…and some counterfactual history thrown in to boot…
Right at 10 years ago, the DM&E seemed to have all their ducks in a row to expand in to the Powder River Basin coal producing area. The only thing it lacked was financing. Two years later, DM&E kind of threw in the towel and was bought by Canadian Pacific. As I recall, CP left the door open for the expansion.
If DM&E had found funding for the expansion, and didn’t find the need to sell to CP, what would have happened to the railroad as the coal dream fell out from under it?
The “War on Coal” for the past several years undoutabtly influenced the earlier decision. The question about reserecting this project also will be influenced by future use of coal for generation of electricity. I doubt there will be any definitive answers from our group.
As a sort of side note: On Sunday, we had a BNSF unit grain train pass by(guess is 6,000’+) with a string of large covered hopper cars, they were mostly lettered for “SDPX and WRFX”; they also carried the graphics for South Dakota Soybean Producers Assoc.[ their major operation is a bean crushing plant in Volga,SD (Brookings Cnty) on what was the DM&E.]
It may now be on the Rapid City,Pierre & Eastern RR(?) Which CPR sold off back in 2014. Not sure where it was headed; from where it was stoppped it could go West onto Transcon, or even turn South toward the Gulf (?)
Today’s (Mon. 10 Apr 2017) Wall Street Journal had a medium-length article on the last page of the B-section - “The Coal Industry Is Reviving but Not Because of Trump” [caps as in original] (bottom of pg. B-10, cols. 1 - 5).
From the article (cols. 4 - 5): “The key is the price of U.S. natural gas . . . Friday morning [front-month futures] fetched $3.33 a million British thermal units.” . . . “Arch Coal* reckons that at prices above $3.00, coal from the Powder River Basin in Montana and Wyoming, where they and Peabody have enormous reserves, is competitive with natural gas almost anywhere in the contiguous 48 states.”
*Above in the article (col. 3) it said: “The two largest U.S. coal producers, Arch Coal and Peabody Energy, have left bankruptcy.”, and “Companies shorn of billions in debt can make money today and possibly a good deal more in the future.” (col. 4)
I don’t think it will ever get resurrected as I didn’t think it made any financial sense to begin with. Apparently the bankers agreed with me. I was more curious about what would have happened if DM&E had gotten the green light and was deep into construction 10 years ago.
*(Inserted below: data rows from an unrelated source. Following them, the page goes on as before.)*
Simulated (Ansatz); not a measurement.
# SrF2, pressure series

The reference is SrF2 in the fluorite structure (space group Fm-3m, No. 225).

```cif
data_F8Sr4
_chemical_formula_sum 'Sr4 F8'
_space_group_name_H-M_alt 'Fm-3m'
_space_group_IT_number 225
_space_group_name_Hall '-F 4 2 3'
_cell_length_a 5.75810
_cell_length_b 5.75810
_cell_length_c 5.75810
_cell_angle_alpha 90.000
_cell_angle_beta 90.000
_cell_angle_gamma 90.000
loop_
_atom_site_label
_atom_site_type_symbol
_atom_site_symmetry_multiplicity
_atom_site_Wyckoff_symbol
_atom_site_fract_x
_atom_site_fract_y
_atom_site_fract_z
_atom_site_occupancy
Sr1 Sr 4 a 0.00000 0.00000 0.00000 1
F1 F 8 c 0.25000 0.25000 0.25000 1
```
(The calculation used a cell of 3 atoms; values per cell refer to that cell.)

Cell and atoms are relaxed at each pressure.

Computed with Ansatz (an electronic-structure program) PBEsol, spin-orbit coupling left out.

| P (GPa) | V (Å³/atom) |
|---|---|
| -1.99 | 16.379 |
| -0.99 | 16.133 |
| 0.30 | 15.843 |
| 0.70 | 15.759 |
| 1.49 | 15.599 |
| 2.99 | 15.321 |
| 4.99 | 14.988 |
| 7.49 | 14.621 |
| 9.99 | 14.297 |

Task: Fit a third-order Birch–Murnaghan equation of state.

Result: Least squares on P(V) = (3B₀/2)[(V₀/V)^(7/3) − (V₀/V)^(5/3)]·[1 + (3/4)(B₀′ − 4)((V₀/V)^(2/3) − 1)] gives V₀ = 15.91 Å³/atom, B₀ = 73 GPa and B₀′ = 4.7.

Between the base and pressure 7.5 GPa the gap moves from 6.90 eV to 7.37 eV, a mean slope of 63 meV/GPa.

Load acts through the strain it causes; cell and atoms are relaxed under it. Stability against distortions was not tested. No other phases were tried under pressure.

If the possibility of access to the PRB had not occurred, 2/3rds of the line, especially to the west, would already have abandoned and the rest might have gone to the great scrapyard in the sky eventually. (remember - the track and subgrade conditions allowed parked railcars to abandon, in-place, overnite.)
Thanks for the info from WSJ regarding coal. I love the use of the word “fetch” in the article.
FWIW…the NS Chicago line here in NW Indiana seems to be running more and more coal. There is almost a daily NS880 which is an EB movement with 2 BNSF motors. Today there were two such EB loads. This is a huge increase over a year ago, when it would be normal to see one such train per week.
With those two coal companies coming out of bankruptcy, it could be good times…for awhile.
Probably as soon as the coal market dropped in the last 2 -3 years, DM&E would not have been able to cover its ‘fixed charges’ = repayment of any bonds and loans it obtained to build the line. Then we would have seen what I believe would have been the first financial reorganization of a significant railroad under the ‘new’ U.S. Bankruptcy Code (based on the 1978 rewrite, before that it was a ‘Section 77 proceeding’). If the DM&E had any chance of making money on just the operating revenues and costs going forward, then its financial structure would have been altered accordingly so that it would be a ‘going concern’. Likely the bankers - more accurately, any bond/ debt holders - would have gotten a ‘haircut’ = bonds greatly devalued. Evidently they were concerned about that possibility.
If I recall correctly, it was the refusal of the Feds to participate with a loan guarantee that finally killed this proposal. With hindsight, they were correct; and the downturn in Powder River coal shipments would have made this line the weakest competitor in market with surplus capacity.
Out here the idea was sold with less than objective information. The best example of that was the promotion of a portion of the line (Sioux Falls to Rapid City) as a passenger rail route.
The chief lobbyist for the deal was a between-public-jobs career politician. He has since regained elective office.